Creating a cozy hearth for the family
Jaclyn Kennison is a freelance writer living and playing in the Black Hills of South Dakota. She owns and manages an art gallery and event venue between fits of shopping and redecorating.
My sister and her partner run a zoo. Not literally, but with two large dogs, four cats, a turtle, a frog and a fish, it sure seems like it. The challenge of housing this many creatures in a two-bedroom home are great, but they love their animals, and so do I.
One of the greatest struggles is the ever-raging war on hair. The four-leggers, as they call them, shed perpetually, and despite constant sweeping and vacuuming, their clothing and furniture is often covered with a fur of its own.
In an effort to combat this situation, they have trained the animals to stay off of the furniture, but with wood floors, they find the animals gravitate toward rugs and carpeted areas, which simply increases the concentration of hair on those surfaces. Dog beds were employed to give the “kids” a place to lie down. These, however, must also be cleaned regularly and the pillows inside the zippered versions offered by pet stores were difficult to clean. Necessity is the seed of innovation and for them it led to sustainable dog beds.
This DIY project is a fairly simple one, though it must be repeated as the bed stuffing will have to be changed occasionally. My sister and her partner took a page from their youth spent cleaning out hampster cages and began a newspaper recycling program of their own.
A stack of thick newspapers got them started. Depending on the size of the bed you are working on, an old, small pillowcase could easily be hemmed to create the pillow. For larger beds, consider cutting up old sheets, or stitching old T-shirts together. Once you have your “pillow case,” cut a few of the newspapers into long strips. Leave a few of them whole and crunch them up to add cushion. Stuff the crunched pieces in intermingling the long strips as well. The idea here is to create plenty of air space to keep the cushioning warm.
To keep the smell at a minimum, shake a few tablespoons of baking soda into the case before sealing it. Then fluff, shake and toss to disperse. Slip into another bag or cover and place in your pet’s favorite corner.
If you can stand a little noise every time your pet lies down, you can also add used plastic bags to the mix. Old T-shirts or rags also work well for stuffing.
End tables such as this can be turned over and made into lovely dog beds. Photo By Jaci Kennison.

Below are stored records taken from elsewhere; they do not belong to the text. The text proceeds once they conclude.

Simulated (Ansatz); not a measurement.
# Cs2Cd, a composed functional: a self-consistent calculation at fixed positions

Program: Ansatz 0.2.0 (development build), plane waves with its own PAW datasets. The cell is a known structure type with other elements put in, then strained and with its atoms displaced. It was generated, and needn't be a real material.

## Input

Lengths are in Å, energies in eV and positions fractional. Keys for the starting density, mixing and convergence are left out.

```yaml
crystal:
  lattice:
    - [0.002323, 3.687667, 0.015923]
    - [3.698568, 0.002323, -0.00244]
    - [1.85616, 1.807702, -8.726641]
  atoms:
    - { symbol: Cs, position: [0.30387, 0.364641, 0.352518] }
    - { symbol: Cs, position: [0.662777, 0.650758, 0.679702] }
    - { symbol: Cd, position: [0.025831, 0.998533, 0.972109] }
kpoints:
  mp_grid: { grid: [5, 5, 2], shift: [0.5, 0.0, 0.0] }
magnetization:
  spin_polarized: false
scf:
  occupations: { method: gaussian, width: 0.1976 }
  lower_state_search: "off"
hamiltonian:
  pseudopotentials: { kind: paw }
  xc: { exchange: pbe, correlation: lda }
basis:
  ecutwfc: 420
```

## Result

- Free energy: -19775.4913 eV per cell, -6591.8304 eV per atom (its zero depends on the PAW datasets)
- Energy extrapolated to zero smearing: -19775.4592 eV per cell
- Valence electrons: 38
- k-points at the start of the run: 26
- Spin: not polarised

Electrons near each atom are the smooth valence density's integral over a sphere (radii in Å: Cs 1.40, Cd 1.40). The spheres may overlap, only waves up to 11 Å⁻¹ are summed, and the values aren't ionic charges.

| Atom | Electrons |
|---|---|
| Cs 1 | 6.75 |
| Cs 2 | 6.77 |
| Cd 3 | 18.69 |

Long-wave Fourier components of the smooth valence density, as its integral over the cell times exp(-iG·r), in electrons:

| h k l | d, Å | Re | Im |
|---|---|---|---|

Creating a space for the dog bed is a good idea too. Raised slightly off the floor, this will give an aesthetic quality to the piece, making it more “furniture” and less “pillow on the floor.” I found a great idea to utilize and end-table online, and for small dogs, you could repurpose a large drawer or basket. Larger dog beds may require a small amount of building, but with a few left-over pieces from another construction project or repurposed furniture piece, it could easily be achieved. A table such as the one shown above could be turned over with small blocks of wood mounted to the bottom (the old top) and with one leg removed for easy entry – turned into a nice bed for a medium sized dog. We love our beautiful, sustainable beds—why shouldn’t our pets?